In December, Judge Paul Malloy agreed that the commission had flouted the law and ordered it to proceed with the cleanup. Amazingly, the elections commission opted instead to convene a meeting to consider whether to comply; it deadlocked, with three Democrats voting against and three Republicans voting for the court-ordered cleanup. Judge Malloy then held the commission and several of its members in contempt.

If only that were the end of this legal drama. The state appealed Malloy’s earlier ruling, and with Wisconsin’s February elections coming up fast, WILL sought to bring the case straight to the state Supreme Court. But the justices split 3–3 on whether to grant immediate review, leaving the case to wind its way through the courts, and last week the Court of Appeals stayed Judge Malloy’s ruling and ground the cleanup to a halt. Now, WILL is appealing to the Wisconsin Supreme Court seeking to have the stay lifted so that voter rolls can be cleaned up in time for this year’s elections.

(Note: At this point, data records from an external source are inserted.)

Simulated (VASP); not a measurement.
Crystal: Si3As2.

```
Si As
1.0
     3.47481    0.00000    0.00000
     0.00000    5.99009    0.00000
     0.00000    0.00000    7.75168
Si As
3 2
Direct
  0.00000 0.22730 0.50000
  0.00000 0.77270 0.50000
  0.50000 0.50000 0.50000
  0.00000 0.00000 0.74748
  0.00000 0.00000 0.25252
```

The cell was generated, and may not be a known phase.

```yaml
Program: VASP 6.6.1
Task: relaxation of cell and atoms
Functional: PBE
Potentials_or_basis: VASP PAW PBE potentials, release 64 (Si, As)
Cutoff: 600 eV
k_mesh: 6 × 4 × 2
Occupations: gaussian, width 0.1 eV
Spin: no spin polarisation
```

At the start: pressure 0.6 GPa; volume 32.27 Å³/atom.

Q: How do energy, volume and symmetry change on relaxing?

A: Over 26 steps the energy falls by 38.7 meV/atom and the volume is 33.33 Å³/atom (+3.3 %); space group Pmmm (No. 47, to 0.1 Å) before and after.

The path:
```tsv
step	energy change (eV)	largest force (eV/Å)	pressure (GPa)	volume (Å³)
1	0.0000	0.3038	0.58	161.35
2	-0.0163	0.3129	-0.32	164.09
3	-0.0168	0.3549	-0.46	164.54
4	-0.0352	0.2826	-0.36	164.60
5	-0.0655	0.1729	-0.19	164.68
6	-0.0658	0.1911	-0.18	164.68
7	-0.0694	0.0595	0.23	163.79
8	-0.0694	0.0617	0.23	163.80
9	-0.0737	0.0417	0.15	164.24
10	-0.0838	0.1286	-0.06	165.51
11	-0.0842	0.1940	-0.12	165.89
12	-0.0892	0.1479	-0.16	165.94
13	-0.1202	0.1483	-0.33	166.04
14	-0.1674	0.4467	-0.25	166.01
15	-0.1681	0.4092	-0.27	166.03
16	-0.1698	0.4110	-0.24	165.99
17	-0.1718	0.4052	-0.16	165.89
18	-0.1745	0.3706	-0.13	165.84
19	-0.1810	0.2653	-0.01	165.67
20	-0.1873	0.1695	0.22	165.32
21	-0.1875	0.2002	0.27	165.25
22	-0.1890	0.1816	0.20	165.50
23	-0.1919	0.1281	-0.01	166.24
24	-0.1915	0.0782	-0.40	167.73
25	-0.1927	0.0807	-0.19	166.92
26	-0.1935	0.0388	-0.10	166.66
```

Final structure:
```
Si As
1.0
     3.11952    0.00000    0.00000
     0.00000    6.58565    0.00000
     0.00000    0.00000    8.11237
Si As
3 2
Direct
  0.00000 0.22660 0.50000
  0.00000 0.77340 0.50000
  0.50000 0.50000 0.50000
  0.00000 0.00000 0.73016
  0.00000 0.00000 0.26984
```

Predictably, activists on the left are demonizing WILL’s effort as “voter suppression” and claim it’s trying to cancel people’s voting rights with insidious-sounding “voter purges.” But as WILL points out in its lawsuit, in all likelihood these registrations are for voters who are already casting their ballots someplace else. And if someone’s registration is improperly canceled, they can re-register — even on Election Day.

Wisconsin elections begin in just a few weeks. Absent a judicial breakthrough, voters will head to the polls knowing their voter rolls are riddled with errors — and that their state is fighting to keep it that way. That’s indefensible, but it’s a clear sign of what lies ahead for election integrity efforts nationwide in 2020.